The essence of Ibsen
It’s nine in the evening and Amita Rana is still busy at the Jawaharlal Nehru University campus putting together the closing act of her upcoming play. It seems like a stretched date with Henrik Ibsen, she says, underlining the hours and research gone into knowing the Norwegian poet and playwright.
“The play is an adaptation of his play The Lady From The Sea, with the sea as a metaphor to look into the complexities of the characters. I had never studied him in college, and the play seems to be a sort of an introduction. Maintaining most of his flair, we have experimented with sound/music and metaphors,” says the student of The School of Arts and Aesthetics, JNU.
A few kilometres away, Shubham Bhatia seems to be running late in getting his act together. “The League of Youth transposes Ibsen’s small-town Norway onto a village in Uttar Pradesh, where an ambitious young man pushes his political agenda with a new party,” he says adding, “for days we have travelled to the hamlets of UP and picked up local inputs. Now we have so much to put together, but it’s going great.”
With the return of the University Ibsen Festival to Delhi colleges after 2010, the moment is to live and act Ibsen. The theatre festival, scheduled from September 19 to 23 at the LTG auditorium, has plays from four Delhi University colleges — Lady Shri Ram College for Women, Ramjas College, Maitreyi College and St. Stephen’s College, besides one from JNU. The students are working on Ibsen’s iconic plays, Hedda Gabler, The Lady from the Sea, Burn and An Enemy of the People, conceived around fusion and Indiani-sation. The fest will see drama bringing together universities, continents and centuries.

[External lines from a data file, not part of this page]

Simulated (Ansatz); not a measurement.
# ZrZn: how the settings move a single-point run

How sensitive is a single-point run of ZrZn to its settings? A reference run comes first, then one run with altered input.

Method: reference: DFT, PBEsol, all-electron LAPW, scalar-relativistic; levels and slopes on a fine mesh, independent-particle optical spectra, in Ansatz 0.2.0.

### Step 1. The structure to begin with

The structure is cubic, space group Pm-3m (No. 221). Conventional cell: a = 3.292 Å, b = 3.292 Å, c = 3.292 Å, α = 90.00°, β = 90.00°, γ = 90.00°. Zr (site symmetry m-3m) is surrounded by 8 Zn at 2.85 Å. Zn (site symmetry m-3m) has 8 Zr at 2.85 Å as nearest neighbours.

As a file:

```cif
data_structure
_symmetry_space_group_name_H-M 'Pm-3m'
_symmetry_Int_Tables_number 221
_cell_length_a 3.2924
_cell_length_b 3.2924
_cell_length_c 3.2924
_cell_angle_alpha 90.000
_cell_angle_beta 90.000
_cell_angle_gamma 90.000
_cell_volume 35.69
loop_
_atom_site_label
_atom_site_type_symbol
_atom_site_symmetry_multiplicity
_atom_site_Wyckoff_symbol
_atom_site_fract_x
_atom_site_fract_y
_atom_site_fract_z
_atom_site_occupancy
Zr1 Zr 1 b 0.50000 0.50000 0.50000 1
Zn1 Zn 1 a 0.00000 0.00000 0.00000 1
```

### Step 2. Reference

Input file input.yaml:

“Besides doing Ibsen for the first time, it is also the first time when we have no play director and competition with other plays. We got some good tips from senior drama students from JNU on documenting the play,” says Yama Seth, president, Dramatics Society, LSR College on her play Burn.
Seth’s team is working on an adaptation from the plays Hedda Gabler by Ibsen and Look Back In Anger by John Osborne. “Both the plays have parallel emotions and structure of relationships. What makes it interesting is our treatment,” she says.
For Nissar Allana, director, Dramatic Art and Design Academy (DADA), the organiser of the festival and the Delhi Ibsen Festival in November hosting pan-Indian participation, the moment is the harbinger of a theatre revolution. “We have a long-term plan for Indian theatre, and Ibsen and colleges are part of it. Ibsen was responsible for bringing realism to the Indian proscenium in the 1920s and 30s. There’s a lot of reading on him now with these plays,” he says. The student teams have been financially supported by DADA, with each given `75,000, lights, a professional platform and publicity.
“We are letting them interact amongst themselves and take help from us. Looking at the hard work going into their plays, we are sure the productions will run beyond the festival,” he says.